I began looking forward to my inevitable brush with Wendy's new Spicy Guacamole Chicken Club as soon as they started bludgeoning us with ads for it last month. Wendy's is my favorite mainstream, national fast food provider, and as an upstanding and right-thinking eater, I like spice, guacamole, chicken, and club. What could possibly go wrong?
I'll tell you what could have gone wrong, buckos. Your blind and unwavering faith in the ability of bacon and avocados (or "tree bacon," as I'm going to pretend I call it) to elevate even the baloniest of sandwiches to Reubenesque or muffalettorious heights could have undermined the whole operation. Wendy's could have very easily half-assed this sandwich from start to finish and still counted on near-universal praise due to our national inability to criticize bacon or avocados.
Talking to food people about bacon and avocados is like talking to my fiancée about Bruce Springsteen. When we started dating, she asked if I was down with Bruce. I said sure, who wasn't born to run, you know? But now we have this conversation twice a year:
Her: "Want to get Springsteen tickets?"
Me: "Maybe. Is he playing for free within walking distance of our apartment on a night when there's no sports on TV?"
Her: "Pretty much, except we have to pay $100 a ticket, drive 50 miles, and sit outside."
Her: "BUT YOU TOLD ME YOU LIKE BRUCE!!!"
That's the sort of misunderstanding you walk into when you tell a Californian (such as my boss and my other boss) you like avocadoes or when you tell any kind of carnivore you like bacon. Both glorified condiments are usually good and sometimes they're great, but just as Springsteen can't rescue a $100 night of sitting in the maybe-rain far from home, avocados and bacon can't cure a bad sandwich.
Wendy's could have taken advantage of your zealotry, but instead they used quality bacon and tree bacon to make a good sandwich even better. The Spicy Guacamole Chicken Club is essentially a deluxed up version of Wendy's very good spicy chicken sandwich, and it is excellent. The bacon adds a ton, the guacamole certainly doesn't detract, and the end result is one of the rare fast food sandwiches worth $4.99.

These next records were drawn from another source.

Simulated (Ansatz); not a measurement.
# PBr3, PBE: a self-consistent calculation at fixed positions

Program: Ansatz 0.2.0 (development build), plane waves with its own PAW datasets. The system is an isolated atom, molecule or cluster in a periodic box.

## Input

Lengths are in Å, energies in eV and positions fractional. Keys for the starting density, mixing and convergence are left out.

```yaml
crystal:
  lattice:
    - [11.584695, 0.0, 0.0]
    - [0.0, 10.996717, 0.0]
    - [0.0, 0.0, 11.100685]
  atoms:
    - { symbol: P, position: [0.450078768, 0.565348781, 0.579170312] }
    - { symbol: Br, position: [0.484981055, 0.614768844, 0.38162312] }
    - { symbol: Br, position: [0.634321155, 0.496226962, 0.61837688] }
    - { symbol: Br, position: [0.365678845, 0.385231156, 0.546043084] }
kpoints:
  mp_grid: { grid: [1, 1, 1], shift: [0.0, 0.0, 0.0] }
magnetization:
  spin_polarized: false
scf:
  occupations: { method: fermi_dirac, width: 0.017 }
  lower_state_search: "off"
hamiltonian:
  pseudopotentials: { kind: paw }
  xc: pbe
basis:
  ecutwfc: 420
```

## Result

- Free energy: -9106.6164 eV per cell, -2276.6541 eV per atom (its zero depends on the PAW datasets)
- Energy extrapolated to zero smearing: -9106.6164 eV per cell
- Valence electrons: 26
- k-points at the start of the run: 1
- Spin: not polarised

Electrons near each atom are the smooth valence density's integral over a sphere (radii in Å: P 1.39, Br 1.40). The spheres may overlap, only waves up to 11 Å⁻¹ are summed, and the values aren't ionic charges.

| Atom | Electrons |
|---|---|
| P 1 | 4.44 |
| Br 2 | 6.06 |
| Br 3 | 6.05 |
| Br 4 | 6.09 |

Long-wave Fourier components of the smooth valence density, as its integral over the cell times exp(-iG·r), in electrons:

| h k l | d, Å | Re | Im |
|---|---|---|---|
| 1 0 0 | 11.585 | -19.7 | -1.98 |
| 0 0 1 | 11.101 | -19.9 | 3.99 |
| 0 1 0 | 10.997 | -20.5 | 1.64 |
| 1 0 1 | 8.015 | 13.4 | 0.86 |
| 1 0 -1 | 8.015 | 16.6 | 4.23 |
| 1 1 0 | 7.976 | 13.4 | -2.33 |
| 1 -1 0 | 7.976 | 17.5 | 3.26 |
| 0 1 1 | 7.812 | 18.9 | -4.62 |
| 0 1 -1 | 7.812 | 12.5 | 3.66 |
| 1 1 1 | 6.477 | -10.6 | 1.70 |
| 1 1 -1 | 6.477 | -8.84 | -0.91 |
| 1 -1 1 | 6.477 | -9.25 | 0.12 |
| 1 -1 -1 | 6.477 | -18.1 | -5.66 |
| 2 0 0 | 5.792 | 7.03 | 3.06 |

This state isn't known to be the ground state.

Don't be distracted by the toppings. The chicken is running this show, and it is a benevolent boss: a nice thick hunk of juicy-enough white meat protected from the elements by a spicy and crunchy coating with a texture two steps better than the typical fast food fry job. The chicken provides most of the heat here, with a strong dose of black pepper augmented by paprika; I even suspect some cayenne dust, though none is listed unless it's going by "and spices."
Wendy's serves this one on the "premium butter toasted bun" they keep trying to get us excited about; it's fine, soft yet sturdy enough to hold up under pretty intense pressure from the chicken and bacon and their squishy affiliates.
About the squishening agents: Why oh why must there be mayonnaise on everything all the time everywhere forever? OK, done. As for the guacamole, it's better than I expected despite being a touch watery and two touches scarce. There's very little of it—the spreads merge into more of an unholy guacaioli than distinct layers of guac and mayo—but the avocado and lime come through (the alleged cilantro and jalapeño do not). The cheese is supposed to be pepper Jack, though mine seemed short on pepper and mostly just did was fast food cheese does: It melted, it added calories, it fused the meat to the other meat.
The bacon was the surprise star. This baby comes with four heavy applewood smoked slices of the finest pig I've encountered on the fast food beat. Take one off to eat naked—you'll still have enough to dress your sandwich and you'll get to fully appreciate the uncommon beauty of cheap bacon that is thick enough to retain some fat and life even after being cooked to sufficient exterior crunch. I'm still not sold on guacamole's universal magic, but I will bow down to the baconists in this case: It is the bacon that raises this sandwich from a B to an A-minus.